Obama: US will respect and work with a freely and fairly elected Kenyan President

Kenyans have been waiting for a signal as to which direction the United States will take regarding the Kenyan General Elections. This is even more important since we have an ICC trial suspect and Jubilee presidential candidate Uhuru Kenyatta pitying against CORD coalition candidate Raila Odinga who once claimed to be Obama's cousin and comes from Obama's father tribe and home town. These two are the leading contenders in the Kenyan presidential race.

Amidst rumours of economic sanctions to Kenya by the West (with US and UK in the lead) if Uhuru ascends to the presidency, many Kenyans have been silently thinking that Obama (and the West generally) prefers a Raila Odinga presidency.

However, in his statement to Kenyans, Obama showed no preference to Raila Odinga nor did he hint at a strained US-Kenya relationship if Uhuru Kenyatta wins the presidency on March 4th. His main emphasis was peaceful, free and fair elections which reflects the will of the people.

Here is the statement

"Habari yako. Over the years, I have been greatly moved by the warmth and spirit - the strength and resolve - of the Kenyan people. And I've been grateful for my connection to Kenya, and the way you've welcomed me and my family to your beautiful country - from my father's village in Alego, to bustling Nairobi.

"In my visits, I've seen your progress. Kenya has lifted people from poverty, built an emerging democracy and civil society, and sustained a spirit of hope in the face of great difficulty. After the turmoil of five years ago, you've worked to rebuild communities, reform institutions and pass a new constitution.

"Now, Kenya must take the next step in March, with the first national elections under your new constitution.

"We all know what makes for successful elections. Kenya must reject intimidation and violence, and allow a free and fair vote. Kenyans must resolve disputes in the courts, not in the streets. Above all, the people of Kenya must come together, before and after the election, to carry on the work of building your country.

"The choice of who will lead Kenya is up to the Kenyan people. The United States does not endorse any candidate for office, but we do support an election that is peaceful and reflects the will of the people.

"This election can be another milestone toward a truly democratic Kenya defined by the rule of law and strong institutions. If you take that step, and reject a path of violence and division, then Kenya can move forward towards prosperity and opportunity that unleashes the extraordinary talents of your people - especially young people. If you continue to move forward, you can build a just Kenya that rejects corruption, and respects the rights and dignity of all Kenyans.

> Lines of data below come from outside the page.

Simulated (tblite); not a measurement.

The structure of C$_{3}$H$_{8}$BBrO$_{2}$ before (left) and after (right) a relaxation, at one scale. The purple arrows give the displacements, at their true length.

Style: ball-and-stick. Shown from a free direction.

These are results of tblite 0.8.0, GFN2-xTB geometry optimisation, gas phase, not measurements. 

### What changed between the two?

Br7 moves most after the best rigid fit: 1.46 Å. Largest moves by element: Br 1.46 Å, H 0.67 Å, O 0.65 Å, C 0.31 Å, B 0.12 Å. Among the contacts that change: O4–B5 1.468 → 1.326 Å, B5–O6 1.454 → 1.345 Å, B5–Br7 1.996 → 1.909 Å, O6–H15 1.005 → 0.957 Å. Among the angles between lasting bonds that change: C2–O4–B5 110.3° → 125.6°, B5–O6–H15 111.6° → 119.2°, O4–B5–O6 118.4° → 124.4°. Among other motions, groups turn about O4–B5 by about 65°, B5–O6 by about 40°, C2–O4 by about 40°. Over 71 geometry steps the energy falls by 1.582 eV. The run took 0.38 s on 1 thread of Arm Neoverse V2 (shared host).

"This is a moment for the people of Kenya to come together, instead of tearing apart. If you do, you can show the world that you are not just a member of a tribe or ethnic group, but citizens of a great and proud nation. I can't imagine a better way to mark the 50th anniversary of Kenyan independence. And I say to all of you who are willing to walk this path of progress-you will continue to have a strong friend and partner in the United States of America. Kwaheri."